My gig in Morecambe was really enjoyable. It wasn't a massive crowd but they really got into it and I had more fun with the show than I've had for ages. Perhaps because I've done it a few times recently I was confident enough to leave the script and ad lib. Not just that, I thought I was doing it well and still moving onwards as a performer. It was enough fun for me to forget the gruelling tedium of the six hour drive to get here. I felt quite proud of myself for doing so well.

I was part of a short comedy festival in the town that spawned Eric Bartholemew (one of my favourite comics, but I hope the local council relents and allows a statue of his friend Ernest Wiseman to be put alongside his own) and there was another gig in the same venue after me, so I hung around to watch. The first act was the great and rude Canadian comic Mike Wilmot. His bit about cunnilingus was so funny that I reached that marvellous point where you are laughing so hard that you slightly lose control of yourself. I don't see myself as a stand-up, and I'm not sure I would be much good as one. It's a very difficult discipline and it's easy to be rubbish or boring or predictable. Mike was none of these and he both made me want to try to be better and to not even bother trying to compete at the same time.
Phil Nichol was next. I had met him briefly before the gig and he looked terrible and he told me that he was extremely unwell. He didn't have to say this. I thought he might actually die (literally), he looked so bad.
Yet once on stage he was full of fun and energy and looned and capered around like he had just won the Mr Healthy competition at the Healthy McHealthy's Health Farm (a real health farm that is notorious for its eccentric policy of only allowing exceptionally healthy people to stay). Again feeling good from my own gig I marvelled at the job I do and the people who also do it and thought wistfully about how lucky I am to be doing it and getting better at it.
Phil came off stage to huge applause, and although I was by now drinking with Mike Wilmot, Phil did not join us. In fact we didn't see him again from the moment he stepped off stage. He may have keeled over in the dressing room. I hope not. He is a nice man and doesn't deserve to be dead yet. But if he is then at least I got to see his last gig.
I didn't really want to stay for the last act. I was keen to move on elsewhere for a drink. But Mike insisted that we watch.
The last act of the evening was Mr Methane.
Like the French music hall act, La Petomane, Mr Methane makes his living by doing amusing farts on stage. I thought I was above such an act - after all my show is about cocks, not farts. I think I am in a position to look down on him.

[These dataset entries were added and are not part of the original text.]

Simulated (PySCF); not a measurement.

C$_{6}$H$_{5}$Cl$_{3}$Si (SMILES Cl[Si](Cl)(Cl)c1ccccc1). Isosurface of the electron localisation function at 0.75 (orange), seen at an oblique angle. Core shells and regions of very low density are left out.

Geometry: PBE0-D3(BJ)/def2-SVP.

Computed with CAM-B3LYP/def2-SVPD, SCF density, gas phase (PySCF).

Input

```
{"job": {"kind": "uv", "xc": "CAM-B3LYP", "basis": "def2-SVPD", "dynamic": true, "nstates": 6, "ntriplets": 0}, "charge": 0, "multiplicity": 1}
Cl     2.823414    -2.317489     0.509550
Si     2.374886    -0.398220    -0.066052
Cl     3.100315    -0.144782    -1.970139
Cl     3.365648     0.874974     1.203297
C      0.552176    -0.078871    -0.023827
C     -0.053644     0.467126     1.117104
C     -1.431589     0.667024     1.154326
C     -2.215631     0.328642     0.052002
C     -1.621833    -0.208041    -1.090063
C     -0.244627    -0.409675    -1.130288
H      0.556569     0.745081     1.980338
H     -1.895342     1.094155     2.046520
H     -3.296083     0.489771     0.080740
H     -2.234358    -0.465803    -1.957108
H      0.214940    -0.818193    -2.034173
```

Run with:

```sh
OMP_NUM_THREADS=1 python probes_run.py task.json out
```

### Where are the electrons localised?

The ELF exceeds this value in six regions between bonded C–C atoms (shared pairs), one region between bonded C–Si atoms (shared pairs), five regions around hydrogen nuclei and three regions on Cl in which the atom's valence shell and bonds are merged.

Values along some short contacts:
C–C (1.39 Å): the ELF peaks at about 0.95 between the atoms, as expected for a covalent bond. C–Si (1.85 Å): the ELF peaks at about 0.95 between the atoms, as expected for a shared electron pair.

Yet it was quite interesting to watch.
Mr Methane is a thin man, I guess in his forties. It's hard to be sure because he wears a brightly coloured superhero costume during his act, complete with a mask around his eyes. Presumably there is a part of him that is ashamed of what he does, but I'm ashamed of a lot of what I do, but do not attempt to disguise myself.
I also fart quite a lot. I just did one then. But I don't have the audacity to charge people to come and watch me do it.

The fart act consists of impressions (of people's farts), farting to music and creating a huge talcum powder explosion precipitated by a guff. One has to at least admire his ability to let off at will (I believe that if he is like his French counterpart, he is able to sort of breathe in air through his anus, which he then releases. So the farts supposedly don't smell, but I wasn't going to get close enough to find out).
It was difficult to believe he was going to get 45 minutes out of this ability and the whole thing did make me feel slightly nauseous. But the audience simply adored it. They laughed and laughed and laughed. I had been proud of myself for holding their attention and making them laugh at some quite complicated comedic constructions, and then this skinny blokes comes on in pink tights and does a smell and has the crowd eating out of his hand (or more accurately eating out of his arse).
Suddenly the act seemed not like a harmless, puerile diversion, but a sophisticated satire of me and all the other comedians in the world. We had stayed to watch and mock and feel superior, but this strange fellow was showing us what our jobs fundamentally boil down to. We can create the most perfectly worded joke in the world, take an amusing concept to absurd heights of twisted logic, but however much people enjoy it, they will laugh just as much (and probably more) at a bloke just blowing off in a small variety of ways.
I had committed the cardinal sin of pride and this was my punishment. To be literally blown off stage by something so unsophisticated, which also held up a mirror to my own pretension. And then fogged up the mirror with a fart. Which was then applauded by an audience as being better than the best thing that I had ever done in my life.
I couldn't stay to the end. Just as Mr Methane farted into the ears of two willing audience members I made my excuses and left.
The cab that took me and Mike back to our hotel passed the statue of Eric Morecambe on the sea front. He was illuminated in the darkness by spotlights, caught in mid leap of his trade mark dance. He seemed to be heading off towards the murky sea in front of him.
I felt like joining him.
But then I felt proud again, to be part of a profession that encompassed both him and Mr Methane. In a way the fact that we make a living from essentially just making fart noises on stage is sort of impressive in itself. And I was in the company of another comic who truly loves his job and the absurdity of what it involves.
We went back to the hotel, laughing all the way.